Flash is used in business a lot and is one of the best deployment tools.
In your opinion. It depends on your priorities.
Second, I don't get why anyone would oppose having it as an OPTION.
The advantage to not having it as an option would be to force developers to use HTML5 and other emerging web standards instead of Flash in order to address the iOS user base.
Apple is being stupid here.
Seriously?
When I get an iPhone I fully expect to be able to install Flash via jailbreak. Although I expect I'll have to backup and rejailbreak everytime they update which is a royal pain in the azz. Thanks for being stupid Apple and Steve Jobs.
OOOooooohhh. By "stupid", you just meant that they don't make the exact product that you want.
Do they seriously think they can control everything?
No.
They will lose badly like they did to MS in the 90s with Windows. Android will crush iPhone in a year or two if Apple doesn't allow Flash among other things, specifically..if they don't open up more.
Ignoring the fact that the smartphone market in 2010 has very little in common with the personal computer market in 2009, isn't that how a free market is supposed to work? If Flash is that important, Apple will lose sales. Doesn't appear to be a problem currently.

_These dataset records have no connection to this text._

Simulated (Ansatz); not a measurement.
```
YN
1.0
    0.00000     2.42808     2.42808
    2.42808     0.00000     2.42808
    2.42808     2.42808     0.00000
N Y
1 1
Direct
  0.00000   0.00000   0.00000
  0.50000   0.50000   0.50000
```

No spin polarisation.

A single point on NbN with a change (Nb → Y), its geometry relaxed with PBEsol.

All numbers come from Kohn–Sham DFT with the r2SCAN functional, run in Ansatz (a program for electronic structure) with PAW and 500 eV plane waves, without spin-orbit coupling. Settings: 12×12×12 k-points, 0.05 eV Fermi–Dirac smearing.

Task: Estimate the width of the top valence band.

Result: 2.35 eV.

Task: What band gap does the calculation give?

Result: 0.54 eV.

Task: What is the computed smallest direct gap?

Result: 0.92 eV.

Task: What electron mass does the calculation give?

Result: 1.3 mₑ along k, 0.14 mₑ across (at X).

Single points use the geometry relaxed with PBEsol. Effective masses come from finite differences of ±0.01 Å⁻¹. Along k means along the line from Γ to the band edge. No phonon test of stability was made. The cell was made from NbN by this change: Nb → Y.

(And currently is when Flash has it's largest advantage. Two years from now, open standards are going to be more competitive with Flash technologically.)
Fine have App Store. Stipulate in the contract you only provide customer support providing users don't unlock the phone and use un-approved apps. But it SHOULD be easy to circumvent this and install another OS or apps, and use it without customer support. Like Android.
If you want an OS like Android, why not use Android? You can even install it on your iPhone!
The biggest advantage of the App Store is that developers actually make money. Not being able to sideload apps from other sources without jailbreak minimizes piracy and cuts out a lot of the crap. Yes, Apple does go too far sometimes. Google Voice being the top example.
I'm not saying that Apple has made the right decisions for the long term. Maybe, maybe not. But the do have good, rational reasons behind their decisions that serve customers, developers, and their bottom line.